Abstracts - 2007
Learning Probabilistic Relational Dynamics for Multiple Tasks
Ashwin Deshpande, Brian Milch, Luke S. Zettlemoyer & Leslie Pack Kaelbling
A good model of world dynamics is essential for an agent to act intelligently in an unknown environment. By observing the effects of actions in the world, the agent can learn to model these dynamics as a set of probabilistic planning rules. However, when task-specific data is limited, existing learning methods often produce incomplete or imprecise rule sets. We employ transfer learning to address this issue. In the transfer learning framework, a set of examples is given for the target task as before; however, in addition, sets of data from related source task are also provided. By generalizing both the structural and parametric knowledge from the source tasks, a more complete and precise model of the target task can be recovered. Preliminary experiments have shown that transfer learning can significantly improve the efficiency of learning probabilistic planning rule sets.
Significant work has been done recently in the formulation and learning
of probabilistic planning rules for a single task .
In these frameworks, the world dynamics can be encapsulated by uniquely
applicable rules, each with a distribution of possible outcomes. Recent
work at MIT has shown that greedily balancing training error and complexity
through various heuristics can be effective in learning a reasonable rule
set of the world dynamics for a single task[6,8].

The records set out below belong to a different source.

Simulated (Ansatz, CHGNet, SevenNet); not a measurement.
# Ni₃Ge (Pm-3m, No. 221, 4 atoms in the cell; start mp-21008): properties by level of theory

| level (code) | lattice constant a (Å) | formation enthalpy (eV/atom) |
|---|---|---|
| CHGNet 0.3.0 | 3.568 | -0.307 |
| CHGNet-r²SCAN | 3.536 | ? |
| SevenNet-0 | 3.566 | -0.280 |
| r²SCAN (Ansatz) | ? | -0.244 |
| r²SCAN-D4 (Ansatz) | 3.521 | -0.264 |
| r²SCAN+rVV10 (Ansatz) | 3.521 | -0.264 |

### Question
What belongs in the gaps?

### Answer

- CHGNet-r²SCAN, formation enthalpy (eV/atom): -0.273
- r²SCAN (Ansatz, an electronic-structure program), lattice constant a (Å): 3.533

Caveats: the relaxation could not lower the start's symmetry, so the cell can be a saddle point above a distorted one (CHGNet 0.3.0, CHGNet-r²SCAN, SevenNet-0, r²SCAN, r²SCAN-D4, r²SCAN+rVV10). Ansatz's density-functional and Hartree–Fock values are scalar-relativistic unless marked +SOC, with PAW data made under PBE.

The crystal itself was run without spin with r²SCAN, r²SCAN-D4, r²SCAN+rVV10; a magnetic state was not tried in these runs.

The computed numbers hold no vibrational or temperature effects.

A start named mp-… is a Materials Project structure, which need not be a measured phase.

We combine probabilistic relational rule learning using a hierarchical
Bayesian model . Following the popular hierarchical
Bayesian framework, a data from a set of
Our approach can be divided into two sections: the formulation of a generative model and the optimization of the general prior and task-specific rule sets. The generative model is used to describe the probability of deriving a task-specific rule set from the general prior. We assume that the general prior is structured similarly to a task-specific rule set with one key difference: multiple rules are allowed to apply to a single world state. Given this rule set prior, various modifications, each with an associated decrease in probability, are made such as adding/deleting rules, changing the context(applicability) of rules, adding/deleting/modifying outcomes, and altering outcome distributions via the Polya distribution . Thus, the probability of modifying a general prior to a task-specific rule set can be computed efficiently. To compute the probability of the general prior, we take the modification probability of creating the general prior from an empty hyper-prior using the same generative process. Note that the generative process automatically reduces complexity as each rule or outcome has an associated cost of creation. Thus, for any assignment of general prior and task-specific rule sets, we can compute the probability of the entire model given the training data.
The second section of our approach involves optimizing the probability of the general prior and task-specific rule sets through various greedy searching methods. As the search space for each task is enormous, we use a coordinated ascent to alternately maximize each task-specific rule set for the source tasks and the general prior independently while holding all other parts of the model fixed. The greedy search for both the general prior and task-specific rule sets involves proposing the addition/deletion of rules and the modification of existing rules' contexts. A secondary greedy search is initiated for each proposed change to find the best corresponding outcome distribution. This secondary search involves proposing the addition/deletion of outcomes and the modification of existing outcomes. For each proposed outcome distribution, the Polya distribution likelihood is calculated to complete the new overall probability of the model given the proposed rule change. At each stage, the greedy search is repeated until no further changes lead to more probable models. Finally, given a stable general prior, a last greedy search is performed to calculate the most probable task-specific rule set for the target task.
Preliminary tests of our approach have yielded encouraging results. The following two graphs show the performance of employing transfer learning with a varying number of source tasks versus learning from the target task alone. The x-axis represents the number of examples in the target task while the y-axis represents the inverse of the error rate.
The first "block size" domain is a simple domain with structural modifications between related tasks. The second "slippery gripper" domain is a more complex domain with parametric modifications along multiple rules between related tasks. In both cases, the transfer learning shows great promise in transferring knowledge from source tasks to the target task by requiring significantly less examples than the non-transfer method to achieve comparable error rates.
We plan to allow for the possibility of overlapping outcomes and/or rules in task-specific rule sets. This may allow for more compact rule sets and a better transfer of knowledge between tasks. Finally, we hope to test this framework on real or simulated data to demonstrate the robustness of our generative model and learning framework.